Carnival moved to a profit in its first quarter as the cruise operator benefited from declining fuel costs. Its adjusted profit handily topped analysts’ expectations.

Shares rose 6 percent in Friday morning trading.

The Miami company earned $49 million, or 6 cents per share, for the three months ended Feb. 28. That compares with a loss of $20 million, or 3 per share, a year earlier.

Stripping out certain items, earnings were 20 cents per share. This easily topped the 9 cents per share analysts surveyed by FactSet were looking for.

Carnival’s stock added $2.67 to $47.09 in morning trading.

Fuel costs dropped to $318 million from $523 million.

Revenue dipped to $3.53 billion from $3.59 billion, falling short of the $3.56 billion that Wall Street expected.

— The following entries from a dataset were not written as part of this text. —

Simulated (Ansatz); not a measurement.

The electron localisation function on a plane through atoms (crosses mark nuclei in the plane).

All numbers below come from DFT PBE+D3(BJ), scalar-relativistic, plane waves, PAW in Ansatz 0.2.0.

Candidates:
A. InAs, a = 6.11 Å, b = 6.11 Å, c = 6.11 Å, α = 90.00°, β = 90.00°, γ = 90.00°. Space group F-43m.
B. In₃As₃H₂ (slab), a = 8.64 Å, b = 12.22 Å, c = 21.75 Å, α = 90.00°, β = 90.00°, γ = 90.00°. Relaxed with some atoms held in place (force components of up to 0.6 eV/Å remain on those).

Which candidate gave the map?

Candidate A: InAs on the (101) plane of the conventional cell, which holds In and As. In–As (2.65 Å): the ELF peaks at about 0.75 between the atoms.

For 2015, Carnival Corp. now anticipates an adjusted profit in a range of $2.30 to $2.50 per share. Its prior outlook was for an adjusted profit of $2.30 to $2.60 per share. The company foresees a second-quarter adjusted profit between 11 cents and 15 cents per share.

Analysts expect full-year earnings of $2.51 per share and second-quarter earnings of26 cents per share.

Carnival said Thursday that it is entering into strategic partnerships with Italian shipbuilder Fincantieri S.p.A and German shipbuilder Meyer Werft that will add nine new cruise ships to its fleet between 2019 and 2022.